Why Dad Jokes are a Good Thing
Dad jokes are terrible, and most Dads tell them. You know the kind of things, those simple and usually pun based jokes that Dads relentlessly repeat throughout the upbringing of their children and beyond. It's actually the main reason I haven't had children is that I am worried that if I do my jokes will get worse.
Actually, as adults Dad jokes are terrible, but I believe they serve a purpose for children. When children are growing up and learning about the world, they inevitably learn humour. Younger children respond to silly sounds, expressive faces, and adults seem to instinctively make funny sounds and pull faces. They learn to discern these silly sounds and faces from normal sounds and faces, so they start to learn the difference between serious and not serious.

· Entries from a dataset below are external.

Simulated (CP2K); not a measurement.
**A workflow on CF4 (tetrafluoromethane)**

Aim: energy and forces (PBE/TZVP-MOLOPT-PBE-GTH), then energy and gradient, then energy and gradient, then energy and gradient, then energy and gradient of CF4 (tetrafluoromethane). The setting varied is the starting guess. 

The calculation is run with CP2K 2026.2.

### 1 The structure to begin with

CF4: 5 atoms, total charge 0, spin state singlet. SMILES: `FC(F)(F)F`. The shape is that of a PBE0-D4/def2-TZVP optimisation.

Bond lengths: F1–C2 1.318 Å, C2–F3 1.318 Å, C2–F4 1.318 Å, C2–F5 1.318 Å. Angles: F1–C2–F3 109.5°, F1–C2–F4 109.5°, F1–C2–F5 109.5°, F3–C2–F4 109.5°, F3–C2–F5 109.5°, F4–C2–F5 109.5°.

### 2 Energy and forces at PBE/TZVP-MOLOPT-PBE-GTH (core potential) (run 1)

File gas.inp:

Then once the children have learned a bit of language they start to learn that things sound alike but mean different things, double meanings. At this point Dad jokes are very funny to the children, and the amount of repetition that is involved doesn't wear thin for some time. They love the surprise that they are assuming that the little joke story is going one way, then because of the double meaning of a word or two, it goes somewhere else they didn't expect. Once the children grow up a bit more and start to appreciate more complex humour such as more advanced wordplay, sarcasm, and irony, the Dad jokes aren't challenging anymore and get embarrassing.
But the jokes did serve a purpose, they were a key part of helping the children along with their development of understanding of humour. And I believe that learning humour is a key skill in life, not only for the obvious social reasons such as being able to relate with people and communicate better, but also because humour is about seeing things differently from how they seem. The ability to see things differently is key to being able to notice potential problems before they occur, and creatively come up with solutions.